No State shall, without Consent of Congress . . . enter into any Agreement or Compact with another State . . .Could this mean the tobacco settlement is unconstitutional? The Competitive Enterprise Institute thinks so.
Ilya Shapiro writes about it:
On August 2, the Competitive Enterprise Institute (CEI), a Washington think tank advocating free markets and limited government, filed a constitutional challenge to the 1998 Master Settlement Agreement (MSA, otherwise known as the Tobacco Settlement). The suit alleges that the agreement between 46 states and the four major tobacco companies is unconstitutional because it violates the Compact Clause of the Constitution: "No State shall, without the Consent of Congress … enter into any Agreement or Compact with another State." (Article I, Section 10). [Full disclosure: I interned at CEI many years ago.]
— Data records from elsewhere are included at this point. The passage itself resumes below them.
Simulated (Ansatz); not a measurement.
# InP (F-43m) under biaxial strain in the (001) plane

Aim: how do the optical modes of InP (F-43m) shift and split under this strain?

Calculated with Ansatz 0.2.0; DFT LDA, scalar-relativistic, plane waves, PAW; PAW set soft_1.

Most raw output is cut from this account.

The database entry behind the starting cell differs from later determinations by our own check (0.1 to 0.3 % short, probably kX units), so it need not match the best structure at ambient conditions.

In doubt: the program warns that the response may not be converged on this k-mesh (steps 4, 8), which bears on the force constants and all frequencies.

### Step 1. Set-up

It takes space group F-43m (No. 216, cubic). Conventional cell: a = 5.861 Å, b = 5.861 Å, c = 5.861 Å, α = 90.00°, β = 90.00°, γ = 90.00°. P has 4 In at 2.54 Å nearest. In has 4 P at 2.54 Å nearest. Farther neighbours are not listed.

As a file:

According to the terms of the Tobacco Settlement -- negotiated in response to snowballing suits seeking to recover for public health costs allegedly related to smoking -- the major tobacco companies would make annual payments to the states in perpetuity, with an estimated cost of $200-250 billion over 25 years. Anybody else that wanted to sell cigarettes -- even a new company that had yet to sell "coffin nails" to anyone or be sued by a single rapacious plaintiffs' lawyer, let alone enter into any settlement -- would be forced either to pay "damages" for others' past "wrongs" or set aside an even larger amount as a sort of collateral against torts that have yet to be committed/invented. Not surprisingly, the small competitors -- about 50 of them so far -- have "agreed" to pay into the extortion scheme.
Thus, Big Tobacco showers the states with money in exchange for protection from competition. It's a win-win, except for retailers, distributors, and small manufacturers -- and smokers. Not to be forgotten, the lawyers negotiating the deal also won a handsome reward of several billion dollars in legal fees for their work on behalf of the public.
"This lucrative backroom deal between state attorneys general and the trial bar has created a new model for targeting other politically incorrect industries and their customers," said Sam Kazman, CEI General Counsel.
CEI filed the suit in federal court in Shreveport, Louisiana, on behalf of a distributor, two small manufacturers, a tobacco store, and an individual smoker against Charles C. Foti, Jr., that state's AG. Its complaint begins with the allegation that the major tobacco companies and the states "became business partners in establishing one of the most effective and destructive cartels in the history of the Nation."
Detailing how the settlement of the state suits morphed into a massive government-enforced tobacco cartel, the complaint concludes that the MSA violated the Compact Clause, which was meant to prevent states from stepping on federal power or bullying other states. In effect, this is an "antitrust" suit against the public acts of states (as opposed to conventional antitrust actions against private entities or behaviors).
That is, by restricting competition and increasing cigarette prices, the states bestowed upon Big Tobacco a sweetheart deal that "transformed the States from adversaries into business partners." The four companies were allowed to maintain their market share and increase revenues to such an extent that, CEI argues, they are on net better off than before having to make the MSA payments. And Congress and the courts were completely cut out of this lucrative deal-making.